Next, try implementing the system using an association list.  There is info on association lists on CMU's on-line version of ClTl2.  The key operators with association lists (or "a-lists") are ACONS and ASSOC.  Here is a simple explanation of their workings:

acons key datum a-list
acons constructs a new association list by adding the pair (key . datum) to the old a-list.

assoc item a-list &key :test :test-not :key
assoc-if predicate a-list
assoc-if-not predicate a-list
Each of these searches the association list a-list. The value is the first pair in the a-list such that the car of
the pair satisfies the test, or nil if there is no such pair in the a-list.

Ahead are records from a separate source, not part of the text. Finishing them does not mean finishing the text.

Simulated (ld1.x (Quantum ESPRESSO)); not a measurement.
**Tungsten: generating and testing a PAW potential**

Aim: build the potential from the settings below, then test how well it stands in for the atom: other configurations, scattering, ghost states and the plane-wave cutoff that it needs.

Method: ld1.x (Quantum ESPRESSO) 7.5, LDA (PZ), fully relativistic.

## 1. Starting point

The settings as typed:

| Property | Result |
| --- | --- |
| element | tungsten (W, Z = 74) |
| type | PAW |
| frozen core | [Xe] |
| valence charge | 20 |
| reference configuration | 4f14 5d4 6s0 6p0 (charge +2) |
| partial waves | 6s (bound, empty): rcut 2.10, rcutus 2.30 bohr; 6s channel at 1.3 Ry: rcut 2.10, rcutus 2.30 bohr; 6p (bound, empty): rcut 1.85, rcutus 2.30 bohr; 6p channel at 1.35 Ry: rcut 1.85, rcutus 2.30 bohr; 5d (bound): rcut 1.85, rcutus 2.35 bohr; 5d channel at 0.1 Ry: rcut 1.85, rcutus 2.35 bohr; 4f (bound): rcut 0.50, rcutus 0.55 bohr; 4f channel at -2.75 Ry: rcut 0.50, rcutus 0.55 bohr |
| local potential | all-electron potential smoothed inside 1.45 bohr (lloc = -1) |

You'll want to keep the transactions for each account in a list, probably, to facilitate the PRINT operator.


Sample Input

new bob 100
deposit bob 150
new sue 300
draw sue 50
draw bob 70
new tom 500
print bob
new emma 400
printall (> balance 199)
deposit bob 100
printall (and (> balance 199) (string< name "PPP"))
 

Sample Output

Account opened for BOB in the amount of $100.
Account for BOB is creditted $150, leaving a balance of $250.
Account opened for SUE in the amount of $300.
Account for SUE is debitted $50, leaving a balance of $250.
Account for BOB is debitted $70, leaving a balance of $180.
Account opened for TOM in the amount of $500.

The account belonging to BOB currently has a balance of $180.
  The transactions on this account are:

  Trans     Amt   Bal
  DEPOSIT   100   100
  DEPOSIT   150   250
  DEBIT      70   180
 

Account opened for EMMA in the amount of $400.
The following accounts satisfy the given s-expression, (> BALANCE 199):
  EMMA, SUE, TOM

Account for BOB is creditted $100, leaving a balance of $280.